The Royal Walk through Tripunithura

The Royal Walk through Tripunithura

  • 12 Feb 2018
  • FWD Admin
  • Features

Indian Heritage Walk Festival organised by Sahapedia and YES Culture walked the walk in the city of Kochi to reminisce the legacy of the Cochin Royal Family

Words by: Roshan D

Indian Heritage Walk Festival, a month-long festival jointly organised by Sahapedia, an online encyclopaedia of Indian arts and culture and YES Culture, the cultural division of YES Global Institute. Kochi was one among the chosen 20 cities in the country, narrating the tales of its rich heritage, art, artists and much more.

The first edition of the walk kick-started through the royal streets of Tripunithura, reminiscing the legacy of the Cochin Royal Family and its contribution towards multiculturalism, public infrastructure, the national movement and conservation of traditional art forms.

The walk that saw a diverse crowd of people from different parts of the country and of different age groups was led by Balagopal, a software engineer and resident of Tripunithura, whose father is a member of the Cochin Royal Family. He talked about the important events relating the city and the Cochin Royal Family.

“Tripunithura holds a great significance in the royal history and it is important to revisit the history through these heritage walks and build a conversation around the place and of its heritage”, said Balagopal.

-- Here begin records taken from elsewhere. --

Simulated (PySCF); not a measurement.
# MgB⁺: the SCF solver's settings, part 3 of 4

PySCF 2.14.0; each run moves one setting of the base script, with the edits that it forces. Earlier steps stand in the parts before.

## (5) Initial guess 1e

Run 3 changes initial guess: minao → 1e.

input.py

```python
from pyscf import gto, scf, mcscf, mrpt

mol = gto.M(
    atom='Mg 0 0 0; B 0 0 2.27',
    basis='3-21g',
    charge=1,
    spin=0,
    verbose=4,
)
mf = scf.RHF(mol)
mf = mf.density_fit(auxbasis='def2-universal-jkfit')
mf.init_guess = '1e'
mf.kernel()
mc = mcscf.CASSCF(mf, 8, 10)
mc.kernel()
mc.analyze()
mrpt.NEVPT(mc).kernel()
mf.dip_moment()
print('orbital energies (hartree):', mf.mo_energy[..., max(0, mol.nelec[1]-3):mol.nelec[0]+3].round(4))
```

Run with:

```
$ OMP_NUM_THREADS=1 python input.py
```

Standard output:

Leading the walk with utmost passion, he started off from the Statue Junction to Poornathrayeesa Temple telling stories about how the lives of the royal family and others in the locality revolved around the temple, of how the temple served as the city’s landmark and how the temple contributed towards the infrastructure of the city by building the railway line from Shornur to Ernakulam.

Walking through the royal streets gave rise to nostalgia and goose bumps as the stories of the throne recounted by Balagopal. Leading the walkthrough Amma Thampuran Kovilakam, which has a direct access for the Royals from the complex to the temple, he recalls the significance of Sakthan Thampuran’s childhood who was brought up at this Kovilakam by his maternal aunt after his mother’s death.

The tour then entered the Kalikkota Palace, which then served as the Royal Theatre for the members of the Cochin Royal Family. In addition to this, the palace is also the house to the portraits of the kings who ruled the Kingdom of Kochi until the independence of India. These portraits are said to be the recreation of the ones that are available at the Mattancherry Palace.

Telling the stories with great zeal, Balagopal walked us through the Thekke Kovilakam, where the members of the Cochin Royal Family are brought in after their demise and later cremated. Right next to the Kovilakam is the Edoop Palace South and Edoop Palace North, which serves as the residential complexes of the existing members of the royal family. Showing us various places nearby that once had royal significance, he walked the tour members to the Iron Bridge, which was built in 1890. He also explained how the deity of Poornethreyeesa Temple is carried on to the other side of the river during the festive times and how then (the period before the iron bridge was built) the elephants that carried the deity swam across the river.

Taking us to the sides of the old establishments of the temple, he explained to us how big the oottupura of the temple was. Though most part of the complex is demolished, the historic and royal essence still remains in the existing buildings and in the soil. The oottupura complex now serves as a storage place for firewood on the one side and on the other side, it serves as the stable for the temple elephant.